Shapton’s another favourite (along with Sheila Heti) of the flavorwire set.  But I like her more.  I really loved Important Artifacts and Personal Property from the Collection of Lenore Doolan and Harold Morris, Including Books, Street Fashion and Jewelry, and ended up ordering it from amazon. This book is a set of ink drawings paired with a sentence or two about people’s exes.  Each page has a point of view, so that you feel the former lover’s aliveness in the new relationship.  An example: “One of the women Len used to know was an opinionated academic.  She wore braces and they looked fantastic.” Or, “Lewis’s ex girlfriend’s name – Fiona – came up at dinner one night.  There was silence between Lewis and his girlfriend, Judy, for eleven minutes as they cut and chewed their steaks.”  The accompanying drawing is a blank page with the name “Fiona” written on it twice.  Sharpness and brevity manage to be evocative rather than reductive, as we imagine the new relationships, replete with doubt and unspoken jealousy and desire.

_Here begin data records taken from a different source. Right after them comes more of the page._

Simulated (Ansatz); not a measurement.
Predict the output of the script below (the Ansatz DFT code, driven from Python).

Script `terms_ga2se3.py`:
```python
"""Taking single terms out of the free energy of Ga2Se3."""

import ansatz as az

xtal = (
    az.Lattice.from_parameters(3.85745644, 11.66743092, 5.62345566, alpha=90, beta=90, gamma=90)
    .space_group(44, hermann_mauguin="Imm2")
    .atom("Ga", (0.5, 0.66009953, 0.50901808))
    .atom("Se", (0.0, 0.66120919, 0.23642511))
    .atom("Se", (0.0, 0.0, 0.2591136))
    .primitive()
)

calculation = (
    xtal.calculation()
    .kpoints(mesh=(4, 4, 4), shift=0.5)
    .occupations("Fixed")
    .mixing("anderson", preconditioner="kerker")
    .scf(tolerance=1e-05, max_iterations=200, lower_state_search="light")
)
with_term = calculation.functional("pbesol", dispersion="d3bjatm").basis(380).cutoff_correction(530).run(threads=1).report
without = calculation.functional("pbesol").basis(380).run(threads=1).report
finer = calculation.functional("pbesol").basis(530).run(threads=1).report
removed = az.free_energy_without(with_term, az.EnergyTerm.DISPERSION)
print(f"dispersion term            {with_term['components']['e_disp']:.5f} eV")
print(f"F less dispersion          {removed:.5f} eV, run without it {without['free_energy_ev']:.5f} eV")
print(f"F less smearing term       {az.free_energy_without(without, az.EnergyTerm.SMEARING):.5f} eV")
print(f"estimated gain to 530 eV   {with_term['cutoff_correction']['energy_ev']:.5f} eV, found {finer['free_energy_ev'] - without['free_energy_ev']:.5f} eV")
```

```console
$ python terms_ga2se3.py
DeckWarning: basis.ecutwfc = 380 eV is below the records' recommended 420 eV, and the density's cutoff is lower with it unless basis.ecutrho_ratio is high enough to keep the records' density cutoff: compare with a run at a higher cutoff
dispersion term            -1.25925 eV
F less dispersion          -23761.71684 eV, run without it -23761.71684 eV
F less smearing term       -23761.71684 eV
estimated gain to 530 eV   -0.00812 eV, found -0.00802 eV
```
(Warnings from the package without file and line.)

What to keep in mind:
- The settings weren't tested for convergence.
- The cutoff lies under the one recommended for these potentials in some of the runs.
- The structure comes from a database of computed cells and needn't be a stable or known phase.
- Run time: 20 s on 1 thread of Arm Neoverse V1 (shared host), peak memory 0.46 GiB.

On Writing by Stephen King

Stephen King’s popularity and huge output have led some people to accuse him of being a hack.  But I think Stephen King is a good writer.  God knows that’s not essential to success, but clearly it’s important to him.   If you’re interested in the craft of writing, this book has a lot of useful advice.  And it’s fun to read too, with biographical details to illustrate his roots as a writer.

Gryphon by Charles Baxter

A while back I read “The Cousins” by Charles Baxter in an anthology called Best American Short Stories 2010.   I had never read anything by Charles Baxter before, and   I immediately went looking for more. I found his latest collection, Gryphon, at the library.  “The Cousins” was one of the newer stories in the collection, but not the only standout.  The first story I read (not the first one in the book) was called “Surprised by Joy”.  In it, a married couple who have lost a child work through their grief and guilt.  There were tears in my eyes at the end. None of the stories were bad, and at least eight were outstanding.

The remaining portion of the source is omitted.